Sun 01 January 2017
| tags: sql R visual studio
References
Beginning SQL Server R Services, Bradley Beard
Beginning SQL Server for Developers, Robin Dewson
Introduction and Motivation
I suppose it's a New Year's resolution of sorts (gasp!), but bear with me. There are so many applications and
languages and tools and such that I want to learn that I can easily let myself bounce from project to project. This is
an intellectual curiosity that I've had my entire life, and I'm proud to have it. However, it has sometimes left me
feeling incomplete with my knowledge - the feeling that I didn't spend enough time on a single task. Perhaps because
my curiosity doesn't come with goals. It's satisfied just being curious, while the analytical part of my mind jumps up
and down with frustration at a trail of incompleteness. So I thought it would be worthwhile to give the analytical
part some credit and set more intentional goals for the curiosity. Thus, I've set out to perform self-learning
projects on a monthly basis. This just so happens to coincide with the new year, hence it being a resolution of sorts.

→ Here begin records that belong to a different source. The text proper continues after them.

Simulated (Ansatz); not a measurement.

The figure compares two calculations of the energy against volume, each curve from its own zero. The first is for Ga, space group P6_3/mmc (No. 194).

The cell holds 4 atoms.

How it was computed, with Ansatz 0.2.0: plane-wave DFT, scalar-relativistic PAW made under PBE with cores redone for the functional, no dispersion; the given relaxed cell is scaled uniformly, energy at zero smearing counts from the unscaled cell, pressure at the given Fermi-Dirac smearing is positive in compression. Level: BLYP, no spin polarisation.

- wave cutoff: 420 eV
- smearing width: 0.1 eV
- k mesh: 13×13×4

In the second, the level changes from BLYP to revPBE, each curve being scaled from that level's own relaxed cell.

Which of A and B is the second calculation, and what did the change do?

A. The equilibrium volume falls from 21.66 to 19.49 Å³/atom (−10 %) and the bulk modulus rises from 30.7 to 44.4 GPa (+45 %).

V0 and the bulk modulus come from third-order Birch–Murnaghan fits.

The choice for this month was a touch arbitrary. When this revelation of intention came to me, I decided to go with
the project on my plate at that very moment. It happened to be SQL Server. Now, I've been working on this for a few
days already, and I'm happy to see there are immediate data science benefits. Microsoft SQL Server 2016 includes
capability for running R (I'll clean up this language in the more technical part of this blog, i.e. defining this
capability), and Microsoft has posted some machine learning examples on GitHub for use with their R Server, so scoRe!
We'll be using Visual Studio as the R IDE, so this month's project is mostly Windows based. SQL
Server is now available in some Linux distributions, and I've already leaped ahead a bit and installed it in a virtual
machine running CentOS. We'll get to this later though.
The purpose of this post will be to document my progress (so I can keep the analytical part of my brain appeased) and maintain notes of sort that I may refer to in later months when I've moved on to other projects.
Terms
In this section I'll keep a running list of terms to define, mostly the different components of my SQL Server
installation.
SQL Server: For our purposes, this refers to the relational database server from Microsoft. The installation documented in this post is the 2016 Developer Version of Microsoft SQL Server. The Developer Version is a free version of the enterprise-level server without the license for production use. Since I've no production or profit motivations at this point, I'm quite secure in meeting that requirement. Just to be complete, let's also define:
a. SQL (Structured Query Language): Check out the wiki . Quick, quick version it's a language used in conjunction with relational databases, i.e. those structured according to the relational model .
b. Server: Check out the wiki page for database server .
R Server: Microsoft's enterprise level R platform. This is based on the CRAN R distribution, but adds high level capabilities for processing of big data in multiple environments. It's provided as R Services in SQL Server 2016 Developer edition.
R Open: Looks and feels like normal R (including the RGui), but Microsoft has added additional packages for this distribution.
R Tools for Visual Studio (RTVS): Turns Visual Studio into an IDE for R. Uses R Open to interpret code developed in Visual Studio.
SQL Server Management Studio (SSMS): The GUI for managing servers.
Installation
I followed the installation directions in reference 1 to install Microsoft SQL Server 2016 Developer edition with R Services, SQL Server Management Studio, Visual Studio 2015, Microsoft R Open, and R Tools for Visual Studio. I also downloaded and unzipped the examples from the RVTS-docs Github repo .
What's next? Well my tendency is to want to run with the R Tools examples, and oh yeah try out the Python Tools too, and ... do things that don't include SQL Server. My first test of sticking to my goals. The data science applications will follow, but let's stay on SQL Server topics.
SQL Server Databases and Admin
So we have a software product that can create and manage databases. Do I know how to create databases? Do I know how to access these databases? Do I know how to administer these databases among users? Do I know how to remotely access these databases? Nope! So I think it's time to find another reference to walk through these capabilities.